Tova v. Gonzales
This text of 176 F. App'x 760 (Tova v. Gonzales) is published on Counsel Stack Legal Research, covering Court of Appeals for the Ninth Circuit primary law. Counsel Stack provides free access to over 12 million legal documents including statutes, case law, regulations, and constitutions.
Opinion
MEMORANDUM
Miguel Angel Araiza Tova, Maria Isabel Ramirez Martinez, and Ivan Araiza Ramirez, natives and citizens of Mexico, petition pro se for review of the Board of Immigration Appeals’ (“BIA”) order denying as untimely their motion to reopen removal proceedings. To the extent we have jurisdiction, it is conferred by 8 U.S.C. § 1252. We deny in part and dismiss in part the petition for review.
We do not review the BIA’s order denying petitioners’ motion to reopen because petitioners have not challenged the BIA’s finding of untimeliness, which is the only issue properly before this court. See Smith v. Marsh, 194 F.3d 1045, 1052 (9th Cir.1999) (“[0]n appeal, arguments not raised by a party in its opening brief are deemed waived.”).

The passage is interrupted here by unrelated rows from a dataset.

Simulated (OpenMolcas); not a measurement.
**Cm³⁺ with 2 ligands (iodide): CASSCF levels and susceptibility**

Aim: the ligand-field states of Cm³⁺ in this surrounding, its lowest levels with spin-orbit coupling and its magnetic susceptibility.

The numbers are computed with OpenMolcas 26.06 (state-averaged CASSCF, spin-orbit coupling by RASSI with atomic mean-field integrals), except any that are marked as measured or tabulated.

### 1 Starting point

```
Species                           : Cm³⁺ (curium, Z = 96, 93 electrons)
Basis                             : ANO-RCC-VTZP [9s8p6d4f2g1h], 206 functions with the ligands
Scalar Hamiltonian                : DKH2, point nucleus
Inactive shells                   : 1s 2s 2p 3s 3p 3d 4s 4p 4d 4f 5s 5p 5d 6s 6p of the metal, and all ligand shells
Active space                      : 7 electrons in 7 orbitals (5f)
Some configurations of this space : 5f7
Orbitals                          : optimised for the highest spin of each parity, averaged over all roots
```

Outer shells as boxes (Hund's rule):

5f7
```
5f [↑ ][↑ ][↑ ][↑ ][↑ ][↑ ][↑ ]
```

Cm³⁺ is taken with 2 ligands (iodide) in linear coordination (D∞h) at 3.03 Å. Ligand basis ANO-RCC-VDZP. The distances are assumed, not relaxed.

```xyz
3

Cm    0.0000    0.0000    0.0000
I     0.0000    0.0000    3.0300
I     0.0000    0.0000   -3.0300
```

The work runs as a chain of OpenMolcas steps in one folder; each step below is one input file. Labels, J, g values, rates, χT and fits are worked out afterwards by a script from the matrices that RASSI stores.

We lack jurisdiction to review the petitioners’ challenge to the BIA’s previous order denying their applications for cancellation of removal because petitioners did not file a timely petition for review of that order. See 8 U.S.C. § 1252(b)(1); Ma v. Ashcroft, 361 F.3d 553, 558 n. 6 (9th Cir.2004).
PETITION FOR REVIEW DENIED in part, DISMISSED in part.
This disposition is not appropriate for publication and may not be cited to or by the courts of this circuit except as provided by Ninth Circuit Rule 36-3.